Courtesy of Jack Warhola
The Yale football team hits the road to play University of Pennsylvania under the lights this Friday, hoping to defend its Ivy League Championship as it begins the second half of its season with an important stretch of conference matchups.
The Bulldogs (3–2, 1–1 Ivy) followed up their first solo-crown campaign since 1980 with a mixed bag of results thus far. After a shocking overtime loss to open the season, the Elis have emerged triumphant from their remaining out-of-conference games. But Yale’s performances against Cornell and Dartmouth still leave questions about where Team 146 will stand at the close of the regular season. In a league in which each team plays other conference foes just once, Saturday’s match against the Quakers (4–1, 1–1) will be a must-win for the Elis if they seek to resurrect their championship aspirations in the weeks to come.
“We’ve had opportunities to improve each and every week,” head coach Tony Reno said. “We’ve taken advantage of most, but, when you look at this team, we’ve got so much more room to grow … we’ll prepare for our next opponent, but, at the end of the day, it’s us against us.”
With Saturday’s 35–28 win against non-conference foe Mercer University, Yale regained some momentum before heading back into Ivy play, after a 41–18 loss to Dartmouth the week prior. The Elis burst out of the gate to seize control of the game on their first drive, when quarterback Kurt Rawlings ’20 found wideout JP Shohfi ’20 down the middle of the field for a 57-yard touchdown. Shohfi would continue to leave his mark on the game, eventually finishing the day with six receptions for 152 yards and two touchdowns. Rawlings, meanwhile, was named Ivy League Offensive Player of the Week for his passing prowess.
Defensively, the Bulldogs seemed to get back on track after allowing 41 points from the Big Green. On the Bears’ second series of the contest, Mercer quarterback Kaelan Riley fumbled after threat of a sack from an oncoming Yale blitz. Defensive back Rodney Thomas ’21 ran the ball back 41 yards for another touchdown to bring Team 146 up by two scores.
However, long-yardage plays allowed Mercer to stay within striking distance by late in the fourth frame. Faced with several third-down attempts, running back Alan Lamar ’20 rushed for multiple third-down conversions to clinch the seven-point victory.

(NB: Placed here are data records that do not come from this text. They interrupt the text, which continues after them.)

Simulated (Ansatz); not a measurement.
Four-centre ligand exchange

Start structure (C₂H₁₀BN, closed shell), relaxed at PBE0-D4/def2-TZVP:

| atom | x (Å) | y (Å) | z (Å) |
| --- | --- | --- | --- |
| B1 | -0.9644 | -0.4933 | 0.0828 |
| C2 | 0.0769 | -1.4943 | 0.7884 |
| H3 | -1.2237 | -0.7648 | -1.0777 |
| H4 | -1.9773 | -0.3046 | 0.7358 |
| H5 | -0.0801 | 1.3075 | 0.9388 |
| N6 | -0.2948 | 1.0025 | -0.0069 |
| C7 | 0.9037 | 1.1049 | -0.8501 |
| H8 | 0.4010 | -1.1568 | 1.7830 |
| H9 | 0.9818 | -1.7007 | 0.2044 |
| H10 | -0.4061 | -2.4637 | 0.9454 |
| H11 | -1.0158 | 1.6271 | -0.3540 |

Against the Quakers — whose lone loss this season also came against the formidable Big Green, the Elis will look to avoid aggregating the errors that doomed them against Dartmouth. In particular, penalties still pose a challenge for the relatively young team. The Bulldogs’ progress in playing more disciplined football decreased their total penalty yardage from 56 against Dartmouth to a more reasonable 22 against Mercer. The Bulldogs will no doubt look to minimize that number further, especially given the game-breaking impact that penalties have on the momentum of an offensive possession and a squad’s ability to finish drives with points.
“Our main emphasis for improvement is to continue finishing drives and staying consistent throughout the game,” Shohfi said. “We want to minimize the lulls when we let off the gas a little bit. Instead, we’re focusing on scoring every time we have the ball, regardless of the situation.”
Penn comes into Friday night’s contest off a tight 13–10 win against Columbia, its first Ancient Eight victory after opening Ivy play with the loss to Dartmouth. Its other wins came at the expense of Bucknell University, Lehigh University and Sacred Heart University, who each allowed the Quakers to put up more than 30 points per game.
Spearheading the Penn offense is quarterback Ryan Glover, who has tallied 795 yards and four touchdowns in the 2018 campaign. Led by running back Karekin Brooks, the Quaker ground game is deadly as well. Second in the conference in average rushing yards per game, Brooks leads the Quakers with 535 total rushing yards and seven touchdowns.
“We’ve got to keep our intensity up for the whole game and not get complacent,” defensive back Malcolm Dixon ’20 said. “We’ve got great players on our defense, and we are a great defense when we are intentional and everyone is flying around and having fun keeping the energy up on the field and on the sideline.”
The Quakers also boast one of the best defenses in the conference, as they lead the Ancient Eight in sacks with a collective 23 for 151 yards. Linebacker Nick Miller has been a catalyst to their success, leading the league in both solo and assisted tackles.
The Elis’ experience playing in tightly-contested affairs throughout their first five games should serve them well against a scrappy Penn squad that has won its two most recent contests by fewer than four points. The Quakers defeated Sacred Heart by four before deploying their formidable defense to earn a 13–10 victory against Columbia. Team 146, which pulled off one-possession wins against both Cornell and Mercer, is no stranger to down-to-the-wire bouts since blowing a three-touchdown lead against Holy Cross.
The game against the Quakers kicks off at 7 p.m. on Friday at Franklin Field.